Researchers at the U.S. Department of Energy’s (DOE’s) National Renewable Energy Laboratory (NREL) have determined how to transport massive wind turbine blades to parts of the country at a lower cost than segmented blades, but the solution will require some flexibility on the part of industry.
Manufacturing blades that can bend with “controlled flexing” will allow railroads to ship longer blades around the United States. Because of bends, twists, and turns in railroad lines, the upper limit for transporting single-piece land-based blades by rail is currently 75 meters.
The conceptual design envisioned by researchers would stretch that limit to 100 meters or beyond for land-based turbines. Blades of this length are already being proposed for offshore wind turbines and can be transported via barge, but they have not been installed inland due to the transportation constraints.
For land-based turbines, the longer blades could be shipped attached across the length of four railcars.

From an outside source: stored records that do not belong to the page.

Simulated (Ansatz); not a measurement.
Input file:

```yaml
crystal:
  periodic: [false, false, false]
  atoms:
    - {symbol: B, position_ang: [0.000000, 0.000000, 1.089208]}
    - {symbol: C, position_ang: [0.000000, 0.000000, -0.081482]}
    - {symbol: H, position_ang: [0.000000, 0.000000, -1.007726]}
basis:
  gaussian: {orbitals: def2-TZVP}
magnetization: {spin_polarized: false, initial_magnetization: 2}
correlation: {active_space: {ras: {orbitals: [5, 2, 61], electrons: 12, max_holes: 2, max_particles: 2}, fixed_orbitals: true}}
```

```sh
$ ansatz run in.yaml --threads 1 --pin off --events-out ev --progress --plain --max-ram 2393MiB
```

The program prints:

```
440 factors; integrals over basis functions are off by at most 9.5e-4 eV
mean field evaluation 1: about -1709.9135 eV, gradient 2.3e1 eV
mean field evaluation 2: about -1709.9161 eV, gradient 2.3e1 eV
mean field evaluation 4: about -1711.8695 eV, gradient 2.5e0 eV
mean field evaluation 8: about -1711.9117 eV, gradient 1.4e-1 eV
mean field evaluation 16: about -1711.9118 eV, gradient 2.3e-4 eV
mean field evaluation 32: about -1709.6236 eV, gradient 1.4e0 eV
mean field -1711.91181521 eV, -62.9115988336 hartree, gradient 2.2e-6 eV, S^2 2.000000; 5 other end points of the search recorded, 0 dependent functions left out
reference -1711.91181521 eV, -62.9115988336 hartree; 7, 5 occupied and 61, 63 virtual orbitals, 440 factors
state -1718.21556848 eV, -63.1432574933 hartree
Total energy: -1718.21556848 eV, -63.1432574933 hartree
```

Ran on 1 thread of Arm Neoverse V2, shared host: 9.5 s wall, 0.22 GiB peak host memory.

Longer blades and taller wind turbines allow for the greater production of energy, even in areas where wind speeds are low. Seeking an economical solution to installing wind turbines has kept wind farms from regions where the resource could potentially be harvested, including the southeast United States. The flexible blade technology may enable more deployment in these areas in the future due to the lower cost. Lowering the cost of transportation and enabling rotors with a higher capacity factor could make these deployments more economically feasible.
“This research can aid in massive deployment of wind energy in different regions of the country — even parts of the country that typically haven’t seen as much deployment,” said Nick Johnson, a mechanical engineer at NREL’s National Wind Technology Center and co-lead of the U.S. Department of Energy’s Big Adaptive Rotor Project (BAR). He is also co-author of a new paper, “Land-based wind turbine with flexible rail-transportable blades,” which appears in the journal Wind Energy Science.
BAR emerged from a 2018 workshop on supersized land-based wind turbine blades. In addition to NREL, other BAR partners are Sandia National Laboratories, Oak Ridge National Laboratory, and Lawrence Berkeley National Laboratory. Engineers at the international organization DNV GL, which has a working relationship with NREL, in 2019 proposed on a conceptual level the controlled flexing of the blades during rail transport. The new paper provides an in-depth investigation into the idea.
Co-authors on the paper are Pietro Bortolotti and Nikhar Abbas from NREL, and Evan Anderson, Ernesto Camarena, and Joshua Paquette from Sandia.
The paper considers a 5-megawatt wind turbine installed on a 140-meter-tall tower.
The scientists examined the potential for five designs that represent the next generation of land-based turbines. They modeled the designs using NREL’s Wind Plant Integrated System Design and Engineering Model (WISDEM) software to determine the best option. One idea, that of cutting a blade in two for transport, was among those considered as a baseline that considers existing technology. The analysis showed that while this is a feasible solution, it does not have the same cost benefits as shipping the single-piece rail-transportable blade.
Blades already possess some flexibility. Traditional blades can have deflections of about 10% of the blade length from the root where they are attached to the turbine to the tip. For the blades envisioned by the BAR research, this increases to 20% to allow for the flexibility required for rail transportation.
Johnson said he sees industry adopting the flexible blades about five years out. “We’re still in the process of fleshing out some of the details, some of the trade-offs associated with the technology,” he said. “We have an industry advisory panel and have had great input and feedback from the members. They’ve kind of steered us in this direction. They think it’s a promising idea, and certainly worthwhile as the impact could be significant.”
The paper points out areas for further research, including the potential for blades even longer than 100 meters.
The research was funded by DOE’s Wind Energy Technologies Office.
NREL is the U.S. Department of Energy’s primary national laboratory for renewable energy and energy efficiency research and development. NREL is operated for the Energy Department by the Alliance for Sustainable Energy, LLC.
Article courtesy of NREL.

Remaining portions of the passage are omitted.